Assaf, Cu already have higher version of *-neutron-* that been mentioned @https://access.redhat.com/errata/RHBA-2015:1866.
When the spike happens, attach perf 'perf record -C <cpu having spike> sleep 3' which will record what the ksoftirqd is doing for 3 seconds. Then you can use the command below to see what has been recorded: # perf report -f --stdio That will give us some clue of what is going on.
Please see comment 10.
The high CPU usage appears to be inefficient conntrack hashing. A typical ksoftirqd in the perf looked like: - 4.26% 4.26% ksoftirqd/10 - 73.78% nf_conntrack_tuple_taken - nf_nat_used_tuple nf_nat_l4proto_unique_tuple tcp_unique_tuple get_unique_tuple nf_nat_setup_info xt_snat_target_v0 ipt_do_table iptable_nat_do_chain nf_nat_ipv4_fn nf_nat_ipv4_out iptable_nat_ipv4_out nf_iterate nf_hook_slow ip_output ip_forward_finish ip_forward ip_rcv_finish ip_rcv __netif_receive_skb_core __netif_receive_skb process_backlog net_rx_action + __do_softirq Conntrack was hashing at about 61:1 $ cat sys/module/nf_conntrack/parameters/hashsize 16384 $ cat ./proc/sys/net/netfilter/nf_conntrack_max 1000000 1000000/16384 = 61 We set this down to a more reasonable 8:1 1000000 / 8 = 125000 (this rounded to 125400 once the parameter was set) echo 'options nf_conntrack hashsize=125400' > /etc/modprobe.d/nf_conntrack.conf However I'm not sure how this operates when neutron/netns is involved. Do we need to set each netns with its own value? The customer has reported one system did still encounter high CPU usage, so checking the correct config is applied and looking at the perf for that. FYI the customer also has RPS and RFS configured on these systems, this apparently drastically improves their GRE speed: echo "65536" > /proc/sys/net/core/rps_sock_flow_entries echo "16384" > /sys/class/net/$DEV/queues/rx-$QUEUE/rps_flow_cnt echo "3fff0003fff" > /sys/class/net/$DEV/queues/rx-$QUEUE/rps_cpus NICs are enic with 5 rx queues and 5 tx queues (not combined rxtx queues). irqbalance runs once in oneshot mode then never again, so there is still RSS across the same CPU mask as above, which is NUMA Node 0.

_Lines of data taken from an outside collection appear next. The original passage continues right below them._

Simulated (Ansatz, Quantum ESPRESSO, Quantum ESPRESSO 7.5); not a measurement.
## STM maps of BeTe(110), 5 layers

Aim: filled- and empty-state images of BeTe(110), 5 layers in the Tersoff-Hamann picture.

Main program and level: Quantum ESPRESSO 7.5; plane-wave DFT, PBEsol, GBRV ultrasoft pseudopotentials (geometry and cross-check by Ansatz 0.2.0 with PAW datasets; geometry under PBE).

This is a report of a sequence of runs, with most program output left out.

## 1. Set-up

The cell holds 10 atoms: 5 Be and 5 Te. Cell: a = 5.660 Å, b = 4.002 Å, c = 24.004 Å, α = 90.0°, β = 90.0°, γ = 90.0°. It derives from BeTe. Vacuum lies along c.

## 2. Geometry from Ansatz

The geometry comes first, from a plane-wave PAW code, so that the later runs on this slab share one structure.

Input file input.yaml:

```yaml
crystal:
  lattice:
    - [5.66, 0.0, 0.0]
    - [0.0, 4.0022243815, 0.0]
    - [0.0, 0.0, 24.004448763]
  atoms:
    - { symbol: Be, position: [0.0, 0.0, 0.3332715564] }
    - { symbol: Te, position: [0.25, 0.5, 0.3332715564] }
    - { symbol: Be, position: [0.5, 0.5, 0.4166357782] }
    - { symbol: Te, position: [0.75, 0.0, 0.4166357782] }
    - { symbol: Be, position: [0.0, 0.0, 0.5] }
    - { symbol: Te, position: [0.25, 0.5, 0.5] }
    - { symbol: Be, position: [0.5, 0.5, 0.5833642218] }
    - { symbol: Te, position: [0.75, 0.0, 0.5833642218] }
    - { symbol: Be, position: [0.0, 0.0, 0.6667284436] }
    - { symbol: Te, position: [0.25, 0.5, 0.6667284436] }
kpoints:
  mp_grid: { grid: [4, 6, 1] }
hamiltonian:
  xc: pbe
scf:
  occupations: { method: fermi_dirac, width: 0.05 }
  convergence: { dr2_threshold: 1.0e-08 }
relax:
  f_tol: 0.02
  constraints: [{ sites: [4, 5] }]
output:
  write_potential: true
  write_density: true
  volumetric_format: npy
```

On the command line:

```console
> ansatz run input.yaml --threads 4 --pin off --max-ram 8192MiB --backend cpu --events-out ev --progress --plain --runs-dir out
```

After changing hashsize even larger, perf still showed the spending time in the same nf symbol. We're now wondering whether a misbehaving netns is generating a lot of badly-hashing traffic leading to inefficiently long linked lists, or if we're tracking connections for too long and should reduce a timeout. The customer indicated one particular namespace had ~200k connections during the last spike, so we're concentrating on collecting that ns' conntrack table during the next event. I discussed ways to add more transmit SNAT IPs (to balance hashing better) with Dan Sneddon from Neutron Eng and with OpenStack support, but that appears to require a non-trivial redesign.
Closing as this is not a Neutron issue, but a platform issue that was eventually resolved by changing the client that was generating the traffic.